Redfin closed 2022 with layoffs, low stock prices and another quarterly loss amid a tough year for the housing market.
The company reported it lost $62 million last quarter, almost double what it lost in the same period in 2021. Revenue was down 25 percent year over year to $480 million.
Redfin posted adjusted EBITDA — earnings before interest, taxes, depreciation and amortization — of $63 million in the fourth quarter.
Revenue from the company’ rent business grew year-over-year for the first time since 2017 as apartment vacancies rose in the second half of 2022. Revenue from rentals increased by 5 percent from the same period in the previous year.

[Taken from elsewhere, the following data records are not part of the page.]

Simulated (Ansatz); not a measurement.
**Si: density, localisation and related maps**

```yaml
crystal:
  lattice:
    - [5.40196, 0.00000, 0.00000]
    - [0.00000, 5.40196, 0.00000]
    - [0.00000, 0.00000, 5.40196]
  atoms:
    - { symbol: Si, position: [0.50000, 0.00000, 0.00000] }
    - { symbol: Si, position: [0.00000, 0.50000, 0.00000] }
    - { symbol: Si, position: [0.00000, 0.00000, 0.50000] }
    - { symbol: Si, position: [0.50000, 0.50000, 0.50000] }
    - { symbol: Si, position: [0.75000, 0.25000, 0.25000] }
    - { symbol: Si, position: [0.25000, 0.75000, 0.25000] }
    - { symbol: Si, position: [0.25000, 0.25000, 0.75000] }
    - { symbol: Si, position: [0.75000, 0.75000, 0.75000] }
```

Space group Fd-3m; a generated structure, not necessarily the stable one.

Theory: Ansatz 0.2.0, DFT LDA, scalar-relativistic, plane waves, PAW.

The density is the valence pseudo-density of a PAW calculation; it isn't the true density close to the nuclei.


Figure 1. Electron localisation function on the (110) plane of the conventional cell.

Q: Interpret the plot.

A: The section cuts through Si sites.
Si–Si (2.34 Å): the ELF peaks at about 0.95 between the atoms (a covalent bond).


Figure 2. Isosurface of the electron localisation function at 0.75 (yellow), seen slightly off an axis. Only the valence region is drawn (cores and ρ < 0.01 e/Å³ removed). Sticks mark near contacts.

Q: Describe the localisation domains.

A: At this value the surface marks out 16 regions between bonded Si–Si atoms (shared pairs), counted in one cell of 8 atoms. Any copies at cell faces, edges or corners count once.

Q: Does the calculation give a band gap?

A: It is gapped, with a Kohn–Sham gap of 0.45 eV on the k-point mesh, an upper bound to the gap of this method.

CEO Glenn Kelman called the uptick a “dazzling turnaround for a business acquired out of bankruptcy,” referring to Redfin’s $608 million acquisition of rental listings company RentPath in April 2021.
Redfin laid off 862 employees — about 13 percent of its workforce — in the fourth quarter, marking the company’s second round of layoffs last year amid the housing downturn. Redfin laid off about 470 employees in June 2022.
The layoffs last quarter coincided with the shutdown of Redfin Now, the company’s iBuying division.
“I probably should have closed the iBuying business earlier,” Kelman told the Associated Press at the time. “It shouldn’t have taken a housing market correction to realize how capital-intensive and risky that was.”
Both the layoffs and the closure of Redfin Now contributed to the company’s loss of two basis points in market share.
Oppenheimer analyst Jason Helfstein also sent the company’s share price to a record low last quarter when he downgraded Redfin’s stock, citing a “fundamentally flawed” business model. The company’s stock hit an all-time low in November.
The company has since shifted some of its business to partner agents instead of in-house agents in an attempt to lower some of the personnel costs such as training.
“Going through this near-death experience of trading at $3 or $4 a share made us examine every cost associated with employing agents and comparing that to the gross profit margin we get from partner agents,” Kelman said.
Kelman also acknowledged the company’s geographic focus has skewed largely to the West Coast, particularly in states where homebuyers are increasingly leaving, like California and Oregon.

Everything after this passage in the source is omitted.